Hi guys,
I have a simple job that uses a tFileList to go through a directory on my local machine, then uses a tHDFSPut to upload the files onto my HDFS. I have made no changes since v6.0 where it used to work. Now I get the following error message after it has loaded the first file.....
Exception in component tHDFSPut_1
java.io.IOException: DataStreamer Exception:
at org.apache.hadoop.hdfs.DFSOutputStream$DataStreamer.run(DFSOutputStream.java:796)
Caused by: java.nio.channels.UnresolvedAddressException
at sun.nio.ch.Net.checkAddress(Net.java:101)
at sun.nio.ch.SocketChannelImpl.connect(SocketChannelImpl.java:622)
at org.apache.hadoop.net.SocketIOWithTimeout.connect(SocketIOWithTimeout.java:192)
at org.apache.hadoop.net.NetUtils.connect(NetUtils.java:530)
at org.apache.hadoop.hdfs.DFSOutputStream.createSocketForPipeline(DFSOutputStream.java:1752)
at org.apache.hadoop.hdfs.DFSOutputStream$DataStreamer.createBlockOutputStream(DFSOutputStream.java:1530)
at org.apache.hadoop.hdfs.DFSOutputStream$DataStreamer.nextBlockOutputStream(DFSOutputStream.java:1483)
at org.apache.hadoop.hdfs.DFSOutputStream$DataStreamer.run(DFSOutputStream.java:668)
The UnresolvedAddressException seems strange since I have run the job perfectly well with the same settings in v6.0, and the 6.1 job was actually able to load a single file before I get this error. To show the structure of the job, I am including a screenshot. The tJava is just in place to log some stuff for me, it does nothing else.....
I have raised another question about a warning box I get when I try to load and run this job. It tells me I have a missing Jar (which is horrendously named ...hadoop-conf-_jW{with lots of other characters and numbers}.jar) and I have seen this raised a few times (with different characters and numbers, but the same "hadoop-conf"). I suspect that this might be something completely different, but put it here just in case.
****FAO Talend****
I have been using your tools for years and have grown to accept that there are small teething troubles between versions. That is fine. But I have had nothing but trouble with the BigData edition with EVERY version I have used. You need to ensure that...

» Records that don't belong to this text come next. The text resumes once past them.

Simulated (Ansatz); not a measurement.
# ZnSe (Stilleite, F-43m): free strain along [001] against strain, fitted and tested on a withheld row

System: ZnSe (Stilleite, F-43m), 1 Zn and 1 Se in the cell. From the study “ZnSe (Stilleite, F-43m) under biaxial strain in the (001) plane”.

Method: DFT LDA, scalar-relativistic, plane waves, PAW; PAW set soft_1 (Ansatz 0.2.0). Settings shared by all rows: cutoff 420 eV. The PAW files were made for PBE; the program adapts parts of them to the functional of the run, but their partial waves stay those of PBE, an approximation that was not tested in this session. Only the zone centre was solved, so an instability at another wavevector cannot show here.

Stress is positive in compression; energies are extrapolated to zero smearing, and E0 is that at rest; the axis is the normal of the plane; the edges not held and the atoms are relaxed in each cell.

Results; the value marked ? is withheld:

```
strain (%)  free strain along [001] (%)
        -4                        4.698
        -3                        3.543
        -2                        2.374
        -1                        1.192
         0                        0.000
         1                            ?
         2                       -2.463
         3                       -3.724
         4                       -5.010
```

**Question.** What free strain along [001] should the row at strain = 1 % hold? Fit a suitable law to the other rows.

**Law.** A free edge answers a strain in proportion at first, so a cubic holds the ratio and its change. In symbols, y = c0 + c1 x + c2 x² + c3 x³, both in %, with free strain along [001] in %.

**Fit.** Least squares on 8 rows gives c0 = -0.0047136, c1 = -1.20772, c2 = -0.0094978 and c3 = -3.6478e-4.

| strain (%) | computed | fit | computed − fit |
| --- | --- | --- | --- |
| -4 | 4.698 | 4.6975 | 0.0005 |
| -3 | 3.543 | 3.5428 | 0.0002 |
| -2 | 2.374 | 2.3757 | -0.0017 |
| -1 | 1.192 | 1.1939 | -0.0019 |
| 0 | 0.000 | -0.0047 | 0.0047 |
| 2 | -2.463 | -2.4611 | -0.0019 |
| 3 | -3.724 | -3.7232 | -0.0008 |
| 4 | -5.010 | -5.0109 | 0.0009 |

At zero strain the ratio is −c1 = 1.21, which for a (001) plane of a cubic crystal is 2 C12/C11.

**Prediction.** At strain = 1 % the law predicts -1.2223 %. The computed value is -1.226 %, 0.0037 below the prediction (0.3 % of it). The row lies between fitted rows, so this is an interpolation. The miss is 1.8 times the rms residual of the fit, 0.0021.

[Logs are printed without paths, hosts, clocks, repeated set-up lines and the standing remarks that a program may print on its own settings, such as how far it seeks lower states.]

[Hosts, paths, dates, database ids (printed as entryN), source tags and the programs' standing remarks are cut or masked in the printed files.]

1) The products are tested properly
2) There are decent tutorials that work
3) There is a consistency in your approach
4) That simple things work
5) That regression between versions is minimised
I always do my best to advocate Talend. I can advocate DI and ESB with no problems. There are niggling issues with both, but there are workarounds and the community are equipped with the knowledge to help people who are not aware of those issues. But with BigData I am pulling my hair out with the lack of information provided by Talend and the apparent lack of knowledge in the community. This needs resolving.